Beyond home/away detection, some smart home enthusiasts that want to take automation to the next level also want to track occupancy at a finer level. They want to know not only whether anyone is home, but also who is at home, and where in the home they are located. This is what this post is about. Room-based location detection allows for automation using more granular information about home occupancy.

Use Cases

You may be wondering about the use cases that are unlocked by deploying this type of a solution at home. Why would this be worth the effort? Here are a few scenarios where I use it today.

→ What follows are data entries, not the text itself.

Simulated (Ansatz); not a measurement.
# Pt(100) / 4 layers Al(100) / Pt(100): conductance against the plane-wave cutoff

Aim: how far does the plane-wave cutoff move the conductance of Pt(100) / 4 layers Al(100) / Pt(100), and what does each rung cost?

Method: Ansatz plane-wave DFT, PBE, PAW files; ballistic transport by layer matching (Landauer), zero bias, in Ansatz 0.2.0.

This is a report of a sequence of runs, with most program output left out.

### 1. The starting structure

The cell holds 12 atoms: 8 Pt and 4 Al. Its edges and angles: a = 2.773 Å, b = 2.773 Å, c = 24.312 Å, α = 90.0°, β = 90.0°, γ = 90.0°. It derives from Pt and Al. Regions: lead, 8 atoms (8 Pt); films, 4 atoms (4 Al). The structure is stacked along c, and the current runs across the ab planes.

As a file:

  1. Keeping lights from turning off when there’s someone in the room. One of the most popular automations is to manage lights using motion sensors, door open/close sensors and timers. This allows for lights to turn on when someone enters the room, and to turn it off after a prior of inactivity. However, motion detectors often fail to detect presence in places like offices where you may be sitting without much movement. Room-based presence detection can keep lights from changing states when there’s someone in the room.
Room-based presence detection can keep lights from changing states when there’s someone in the room.
  1. Keeping the lights from turning on when you walk into an occupied room. Light automation based on a motion alone will turn lights on when someone walks into a room, even if someone is already there. This makes automation on motion alone not ideal for bedrooms where someone may have lights off because they are sleeping. Room-based presence detection can add additional smarts to these types of automation routines by taking into account whether a room is already occupied before executing a routine.
  2. Additional signal for reducing false negative rates for home/away detection. Room-based presence detection provides yet another signal that prevents the system from flipping overall home occupancy to ‘away’. Since presence detection works best when there are different types of sources for occupancy information, this can make your home/away system even more reliable. This can help ensure that unoccupied tasks do not kick off when they shouldn’t.

The setup

The setup is fairly inexpensive and straightforward assuming you already have Home Assistant and an MQTT broker running. If you don’t have an MQTT broker running, you can easily spin one up as it is available as an addon that can run on Home Assistant OS. The documentation for the Mosquitto addon should be sufficient to get started. You’ll need an ESP32 for each node you want to set up. You’ll probably want to deploy 3-5 or even more depending on the size of your home, but you can certainly start with one to kick the tires.

Diagram

ESPresense project provides easy-to-follow instructions on their install page. Once an ESP32 is flashed with ESPresense, you’ll provide each node with the Wi-Fi configuration, MQTT info and a few other pieces of information via a web-based configuration page while the device is initial AP mode. You can also make changes once the device is on your Wi-Fi by pointing your web browser to the device’s IP address.

Once configured, your Home Assistant sensor config might look something like this for each ‘tracker’ such as your smartphone or smartwatch:

  - platform: mqtt_room
    device_id: "iBeacon:80c5g842-ed62-436c-6217-02aba49t3fd4-100-1"
    name: "My Smartphone"
    state_topic: "espresense/rooms"
    timeout: 60
    away_timeout: 300

And for every ESP32, you can monitor it’s online/offline status with a sensor like:

  - platform: mqtt
    name: Office MQTT room
    state_topic: espresense/rooms/office/status
    json_attributes_topic: espresense/rooms/office/telemetry
    payload_on: online
    payload_off: offline
    device_class: connectivity

The result

Once up and running with a configuration above, your Home Assistant dashboard could be setup to show something like this:

The result

At this point you can now incorporate these new sensors into your automations and make your smart home even smarter.